ZSON, PostgreSQL extension for compressing JSONB

Started by Aleksander Alekseevover 9 years ago14 messagesgeneral
Jump to latest
#1Aleksander Alekseev
aleksander@timescale.com

Hello.

I've just uploaded ZSON extension on GitHub:

https://github.com/afiskon/zson

ZSON learns on your common JSONB documents and creates a dictionary
with strings that are frequently used in all documents. After that you
can use ZSON type to compress documents using this dictionary. When
documents schema evolve and compression becomes inefficient you can
re-learn on new documents. New documents will be compressed with a new
dictionary, old documents will be decompressed using old dictionary.

In some cases ZSON can save half of your disk space and give you about
10% more TPS. Everything depends on your data and workload though.
Memory is saved as well. For more details see README.md.

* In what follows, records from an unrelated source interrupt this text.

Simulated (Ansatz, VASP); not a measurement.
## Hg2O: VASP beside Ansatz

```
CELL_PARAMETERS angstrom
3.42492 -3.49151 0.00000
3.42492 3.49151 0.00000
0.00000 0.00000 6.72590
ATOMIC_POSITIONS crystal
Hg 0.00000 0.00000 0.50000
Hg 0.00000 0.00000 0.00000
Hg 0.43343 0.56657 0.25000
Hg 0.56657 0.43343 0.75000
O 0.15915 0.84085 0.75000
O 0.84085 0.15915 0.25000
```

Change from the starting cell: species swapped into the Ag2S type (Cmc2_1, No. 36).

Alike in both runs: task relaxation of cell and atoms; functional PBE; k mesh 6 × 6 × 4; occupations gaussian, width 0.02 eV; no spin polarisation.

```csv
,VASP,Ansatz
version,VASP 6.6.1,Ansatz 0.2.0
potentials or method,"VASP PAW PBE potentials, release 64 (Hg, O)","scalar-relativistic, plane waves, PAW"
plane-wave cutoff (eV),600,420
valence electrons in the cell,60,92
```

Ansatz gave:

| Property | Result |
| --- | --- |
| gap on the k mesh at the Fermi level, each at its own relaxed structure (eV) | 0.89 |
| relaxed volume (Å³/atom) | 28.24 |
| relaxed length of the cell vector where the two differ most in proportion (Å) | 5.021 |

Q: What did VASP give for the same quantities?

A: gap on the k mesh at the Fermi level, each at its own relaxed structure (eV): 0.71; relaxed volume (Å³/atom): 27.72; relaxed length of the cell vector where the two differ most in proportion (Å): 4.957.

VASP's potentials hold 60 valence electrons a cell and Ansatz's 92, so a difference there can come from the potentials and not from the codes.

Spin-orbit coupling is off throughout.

Please don't hesitate to ask any questions. Any feedback and pull
requests are welcome too!

--
Best regards,
Aleksander Alekseev

#2Alan Gano
alangano@gmail.com
In reply to: Aleksander Alekseev (#1)
Re: ZSON, PostgreSQL extension for compressing JSONB

I like this, seeing that the keys of JSON docs are replicated in every
record.

I makes my old-school DBA-Sense start to itch.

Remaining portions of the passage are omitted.